Kerik was convicted on a pair of misdemeanors in a deal that spared him any jail time. He instead was ordered to pay $221,000 in fines at the 10-minute hearing.
Kerik acknowledged accepting $165,000 worth of renovations on his Bronx apartment from a company attempting to do business with the city — a New Jersey construction firm with alleged links to the mob. He also admitted failing to report a loan as required by city law.
The plea bargain allows Kerik to continue his new career as a security consultant in the Middle East.
Prosecutors had considered bringing felony bribery charges against him based on allegations that in exchange for the renovations he helped the company, Interstate Industrial Corp., seek business with the city.
In entering his plea, Kerik admitted speaking with city officials about Interstate but never acknowledged a link between the renovations and his support of the company. Outside court, Kerik showed no sign of remorse and offered no apology.
"The last year and a half has been a tremendous burden," Kerik said. "But today it's over. Now I can get on with my business."
Through his attorney, Kerik had previously denied any wrongdoing, saying that he paid every bill he received for the job — about $30,000 — and that he never intervened for Interstate.
The home, bought in 1999 for $170,000, sold in 2002 for $460,000 after real estate advertisements described it as a "gem" adorned with marble and granite.
Kerik first drew national attention while leading the Police Department's response to the Sept. 11 terror attacks. By late 2004, President Bush wanted him for homeland security chief, but he withdrew after acknowledging he had not paid all taxes for a family nanny-housekeeper and that the woman may have been in the country illegally.
More problems surfaced last year when the New Jersey Division of Gaming Enforcement filed court papers seeking to revoke Interstate Industrial's license to work on casinos in Atlantic City. The papers cited testimony by mob turncoats that owners Frank and Peter DiTommaso were associates of the Gambino organized crime family.
The civil complaint also detailed Kerik's cozy relationship with an Interstate official. In 1999, he sent a series of e-mails to the official that "indicated his lack of sufficient funds to both purchase and renovate his new Bronx apartment" and "indicated he would provide information to Frank DiTommaso regarding New York City contracts," the papers said.
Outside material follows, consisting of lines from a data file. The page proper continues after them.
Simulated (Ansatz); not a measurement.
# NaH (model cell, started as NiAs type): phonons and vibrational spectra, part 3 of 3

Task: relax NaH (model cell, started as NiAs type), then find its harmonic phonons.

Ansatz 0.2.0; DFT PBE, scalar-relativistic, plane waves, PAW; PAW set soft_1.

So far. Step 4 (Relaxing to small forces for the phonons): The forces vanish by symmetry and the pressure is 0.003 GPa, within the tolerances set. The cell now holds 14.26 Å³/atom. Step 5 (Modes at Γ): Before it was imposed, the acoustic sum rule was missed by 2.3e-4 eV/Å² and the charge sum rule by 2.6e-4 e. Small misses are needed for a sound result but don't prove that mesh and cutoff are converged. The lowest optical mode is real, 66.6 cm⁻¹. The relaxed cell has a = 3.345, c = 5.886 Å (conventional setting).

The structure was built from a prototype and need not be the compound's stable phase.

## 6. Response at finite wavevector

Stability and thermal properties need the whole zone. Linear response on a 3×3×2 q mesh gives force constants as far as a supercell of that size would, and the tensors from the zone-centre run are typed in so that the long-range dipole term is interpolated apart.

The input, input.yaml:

In recent months, a grand jury has heard conflicting testimony from the DiTommaso brothers — who denied paying for the renovations — and from a contractor who said they picked up most of the tab. Former New York Mayor Rudolph Giuliani, a close friend of Kerik and his one-time boss, also testified.
Giuliani said Friday that the guilty pleas do not diminish Kerik's accomplishments.
"This should be evaluated in light of his service to the United States of America and the City of New York," Giuliani said in a statement.